RTI Application Results in Belated Triumph as Air India Gets Paid For PM’s Flights

Rs 119.70 crore was owed to Air India by the Prime Minister’s Office for the use of chartered flights by Prime Minister Narendra Modi.

Rs 119.70 crore was owed to Air India by the Prime Minister’s Office for the use of chartered flights by Prime Minister Narendra Modi.

Prime Minster Narendra Modi walks out of the airplane as he arrives at JFK airport in New York September 26, 2014, a day before his appearance at the United Nations General Assembly. REUTERS/Mohammed Jaffer-SnapsIndia

Prime Minster Narendra Modi walks out of the airplane as he arrives at JFK airport in New York September 26, 2014. Credit: Reuters/Files

New Delhi: After much delay, a bill of Rs 119.70 crore raised by Air India for eight chartered flights undertaken by Prime Minister Narendra Modi has finally been paid. This has now been revealed by the Prime Minister’s Office (PMO) on its official website.

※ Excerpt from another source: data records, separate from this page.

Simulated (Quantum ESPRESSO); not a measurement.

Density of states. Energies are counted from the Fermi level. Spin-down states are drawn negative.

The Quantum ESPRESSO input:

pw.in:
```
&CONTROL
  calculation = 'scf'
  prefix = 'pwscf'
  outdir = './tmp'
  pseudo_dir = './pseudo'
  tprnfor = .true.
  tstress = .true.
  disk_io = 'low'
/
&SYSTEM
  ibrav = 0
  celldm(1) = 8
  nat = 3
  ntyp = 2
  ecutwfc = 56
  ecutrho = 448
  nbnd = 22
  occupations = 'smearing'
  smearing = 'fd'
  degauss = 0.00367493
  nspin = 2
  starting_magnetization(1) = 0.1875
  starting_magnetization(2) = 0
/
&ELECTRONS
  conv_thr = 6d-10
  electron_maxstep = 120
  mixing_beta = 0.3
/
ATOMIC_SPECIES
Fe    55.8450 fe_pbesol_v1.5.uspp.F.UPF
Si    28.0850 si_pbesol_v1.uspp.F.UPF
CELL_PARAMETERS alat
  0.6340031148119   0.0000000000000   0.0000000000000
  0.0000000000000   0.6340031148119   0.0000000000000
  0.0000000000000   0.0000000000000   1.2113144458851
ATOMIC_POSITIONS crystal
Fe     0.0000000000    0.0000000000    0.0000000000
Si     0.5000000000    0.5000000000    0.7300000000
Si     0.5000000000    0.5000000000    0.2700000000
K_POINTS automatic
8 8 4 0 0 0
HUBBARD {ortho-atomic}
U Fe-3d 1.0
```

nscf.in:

This bill has been paid nearly a year after the last bill of Rs 147.90 crore, which covered four flights each undertaken in 2013-14 and 2014-15 by former Prime Minister Manmohan Singh and his successor Modi, was cleared.

According to RTI activist, Commodore (Retd.) Lokesh K. Batra, who had filed RTI applications, it was on January 30 that Air-India finally received the sum of Rs 119.70 crore as payment for eight chartered flights taken by the prime ministers.

Batra had filed the RTI application on August 14, 2015, asking for details of expenses incurred on air travel during foreign visits made by Prime Minister Modi and former prime ministers. Additionally, he had sought the details for the filing of ‘flight returns’, the raising of bills or invoices, clearing of bills on completion of the visit and the copy of bills.

Batra had stated that the case involved substantive public interest as the bailout amount – which reportedly was in thousands of crores – being given to Air India was drawn out of the government exchequer and was the money of the taxpayers.

In his petition, Batra had also reflected on how such delays were impacting the balance sheets and operations of Air India stating that, “the airline reported an operating loss of Rs 2,636.10 crore in 2014-15 and lags behind in the targeted financial parameters laid down in the turnaround plan drawn up in 2012 when it got a bailout package of Rs 30,000 crore.”

He had also noted that there was a need to bring reforms to achieve more transparency in settling bills from the prime minister’s foreign visits as large amounts of tax-payers money was involved in it.

In its order in the matter though, Chief Information Commissioner R.K. Mathur had earlier in January 2017 ruled that the procedure involved in calculating the cost of foreign travel by the prime minister need not be disclosed due to “important security concerns.”

However, the commission agreed that “the appellant’s motive is to improve the governance and transparency in settling the bills of the PM’s foreign/domestic visits as public money is involved. The loss of public money can add to the burden of tax-payers.”

It had also observed that “the appellant has repeatedly stressed on timely payment of bills and the institution of suitable internal guidelines to facilitate payments. He has stated that this is in public interest. The respondents have taken note of this”.

Batra said on September 12, 2016, the PMO website had uploaded information that eight bills had been paid but later changed their status saying they were still “under process”.

He hoped that finally the public authorities will “institute suitable norms and guidelines to facilitate expeditious clearance of chartered flights bills as the issue is directly concerned to tax-payers money.”